Posted by colleague at September 30, 2007 10:17 AM

Which amply demonstrates just how far gone the "mainstream" Left is these days ...

Posted by Hube at September 30, 2007 10:34 AM

So O'Reilly's loathesome comment was accurate? Or perhaps you're trying to say it's "wrong-but-understandable?"

Posted by colleague at September 30, 2007 10:51 AM

O'Reilly made his case against Kos which, if you bothered to watch the shows he devoted to the matter, highlighted the non-moderated comments and "diaries" permitted (or used to be permitted?) at the site, not so much the actual main contribs.

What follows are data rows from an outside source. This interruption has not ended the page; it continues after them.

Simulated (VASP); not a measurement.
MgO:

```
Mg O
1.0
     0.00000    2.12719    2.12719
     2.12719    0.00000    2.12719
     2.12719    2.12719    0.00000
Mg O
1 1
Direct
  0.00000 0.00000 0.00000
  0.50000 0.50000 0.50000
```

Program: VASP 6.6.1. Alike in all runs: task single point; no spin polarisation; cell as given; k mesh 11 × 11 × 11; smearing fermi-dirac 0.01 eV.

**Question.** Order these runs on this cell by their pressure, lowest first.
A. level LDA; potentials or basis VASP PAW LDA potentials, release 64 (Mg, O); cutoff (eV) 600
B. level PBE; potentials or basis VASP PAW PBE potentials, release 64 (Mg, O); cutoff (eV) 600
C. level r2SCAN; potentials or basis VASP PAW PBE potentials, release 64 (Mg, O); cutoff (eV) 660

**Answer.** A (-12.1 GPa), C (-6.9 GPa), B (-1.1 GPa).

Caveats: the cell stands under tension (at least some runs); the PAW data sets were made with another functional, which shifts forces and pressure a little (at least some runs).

Posted by Hube at September 30, 2007 10:58 AM

"... highlighted the non-moderated comments ...." ==> Hube

Were these non-moderated comments of such a nature that they should not have been permitted, or is this just one more example of the Right's obsession with control?

Furthermore, is a "Nazi outlet" an apt label for these comments?

I ask, because I find in general that O'Reilly's attitude toward those whose politics he does not like tend toward being fascist, or at least extreme hyperbole, something like his "Nazi outlet" characterization seems to be.

Posted by Perry Hood at September 30, 2007 10:39 PM

That said, I find John Edwards' statement to be atrocious, although I do understand the point that he was trying to make about our justice system regarding drug law enforcement. Instead, we need to focus more on white-collar crimes like fraud.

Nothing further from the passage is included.